5.17. Program: dutree
The
dutree program, shown in Example 5-3, turns the output of du:
% du pcb
19 pcb/fix
20 pcb/rev/maybe/yes
10 pcb/rev/maybe/not
705 pcb/rev/maybe
54 pcb/rev/web
1371 pcb/rev
3 pcb/pending/mine
1016 pcb/pending
2412 pcb
into sorted, indented output:
2412 pcb
| 1371 rev
| | 705 maybe
| | | 675 .
| | | 20 yes
| | | 10 not
| | 612 .
| | 54 web
| 1016 pending
| | 1013 .
| | 3 mine
| 19 fix
| 6 .
The arguments you give dutree are passed through
to du. That way you could call
dutree in any of these ways, or maybe more if
your du supports other options:
% dutree
% dutree /usr
% dutree -a
% dutree -a /bin
The %Dirsize hash maintains the mapping of names
to sizes. For example, $Dirsize{"pcb"} contains
2412 in this sample run. We'll use that hash both for output and for
sorting each directory's subdirectories by size.

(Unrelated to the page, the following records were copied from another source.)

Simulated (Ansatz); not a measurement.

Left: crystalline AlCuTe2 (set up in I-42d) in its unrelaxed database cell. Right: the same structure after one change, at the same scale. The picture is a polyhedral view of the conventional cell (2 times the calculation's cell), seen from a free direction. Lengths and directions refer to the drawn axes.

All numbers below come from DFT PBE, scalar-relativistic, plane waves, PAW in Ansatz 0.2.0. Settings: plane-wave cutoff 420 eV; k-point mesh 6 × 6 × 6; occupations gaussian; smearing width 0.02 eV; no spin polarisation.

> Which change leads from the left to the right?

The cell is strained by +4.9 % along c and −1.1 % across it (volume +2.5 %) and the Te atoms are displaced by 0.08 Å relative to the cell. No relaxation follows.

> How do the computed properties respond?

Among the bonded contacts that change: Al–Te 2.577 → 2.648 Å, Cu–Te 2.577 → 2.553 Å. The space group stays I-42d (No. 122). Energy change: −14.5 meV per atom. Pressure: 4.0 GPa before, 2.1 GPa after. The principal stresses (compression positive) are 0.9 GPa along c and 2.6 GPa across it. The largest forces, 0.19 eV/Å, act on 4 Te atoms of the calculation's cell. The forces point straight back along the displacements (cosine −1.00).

%Kids is more interesting. For any given path
PATH,
$Kids{PATH} contains a
(reference to an) array of names of subdirectories of this one. The
"pcb" entry contains a reference to an anonymous
array containing "fix", "rev",
and "pending". The "rev" entry
contains "maybe" and "web". The
"maybe" entry contains "yes"
and "not", which do not have their own entries
because they are end nodes in the tree.
The
output function is passed the start of the
tree—the last line read in from the output of
du. First it prints that directory and its size.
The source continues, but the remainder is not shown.